Sunday, September 23, 2007

All Ur Gnosis R Belong To Us?

I was reading this thread over at the Palm Tree Garden forums. The basic thrust of the thread is a discussion about the elitism found in ancient Gnostic texts, and WTF is up with the whole holier-than-thou-I-know-something-you-don't-know attitude that winds it's way through a number of the Gnostic texts, to varying degrees, like a tarnished string of pearls.

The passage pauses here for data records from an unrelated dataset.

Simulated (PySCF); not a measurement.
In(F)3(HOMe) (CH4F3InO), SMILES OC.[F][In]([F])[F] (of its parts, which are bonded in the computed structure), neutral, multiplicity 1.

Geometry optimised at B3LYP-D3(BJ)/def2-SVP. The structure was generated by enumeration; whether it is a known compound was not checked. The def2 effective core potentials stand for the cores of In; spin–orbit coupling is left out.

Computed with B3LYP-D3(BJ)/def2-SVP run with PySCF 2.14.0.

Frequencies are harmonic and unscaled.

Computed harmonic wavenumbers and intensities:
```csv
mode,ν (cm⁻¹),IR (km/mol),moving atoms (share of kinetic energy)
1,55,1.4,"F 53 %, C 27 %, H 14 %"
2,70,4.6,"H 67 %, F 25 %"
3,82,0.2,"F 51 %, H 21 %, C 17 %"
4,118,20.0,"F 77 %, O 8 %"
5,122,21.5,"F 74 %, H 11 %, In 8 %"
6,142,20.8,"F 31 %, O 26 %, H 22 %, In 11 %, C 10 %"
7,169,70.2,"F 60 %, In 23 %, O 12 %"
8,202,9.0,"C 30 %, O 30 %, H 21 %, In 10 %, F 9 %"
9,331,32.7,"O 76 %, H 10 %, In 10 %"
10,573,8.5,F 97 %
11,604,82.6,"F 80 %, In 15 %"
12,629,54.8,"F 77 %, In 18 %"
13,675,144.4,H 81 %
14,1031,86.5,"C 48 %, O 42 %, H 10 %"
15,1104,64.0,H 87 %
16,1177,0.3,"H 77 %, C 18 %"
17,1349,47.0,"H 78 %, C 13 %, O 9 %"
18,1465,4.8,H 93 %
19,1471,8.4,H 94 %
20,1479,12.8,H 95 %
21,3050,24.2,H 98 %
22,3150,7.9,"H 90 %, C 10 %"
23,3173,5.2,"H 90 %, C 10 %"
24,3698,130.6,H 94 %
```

While reading some of the thoughts expressed I had some thoughts of my own about how I felt (which I wrote down), mostly whereas it relates to who has access to this whole gnosis thing. Is it reserved only for an elite few, or is it indeed like an apple on the eternal tree of life? Here's some of what I wrote down as I was thinking about these issues:

"I think everyone is capable of gnosis. Everyone can, but not everyone will in any given lifetime. The Spark of the Divine within us all (and I think it is within us all with varying levels of intensity [the Inner Fire must be stoked until it consumes the Material]) guarantees our place in the Pleroma, but given the nature of the earthly "reality", there is a process that must be fulfilled. The key to the exit. In the fullness of time everyone will make their way through the Labyrinth (the Unknowable has unknowable patience) like a trickle of water from a fountain. What does it mean when most souls have returned to the Pleroma, and less and less are left in the Labyrinth? End of the world(s) perhaps? I think the world(s) will exist only long enough for all Divine Sparks to return to the Pleroma. Once that occurs, the purpose of the world(s) will cease and there will only remain the Pleroma."

Whereas it concerns the seemingly elitist ideas in the texts, I think it is critical to remember that while gnostically inspired, the texts are still made by man and are thus capable of, if not rife with, flaws. The key is to use that old gnosis stuff and determine what is of value and what is irrelevant in the bigger picture. The problem with that is the end result can be very subjective, but I think some intents or themes are common enough that most can recognise them for what they are and regard them accordingly.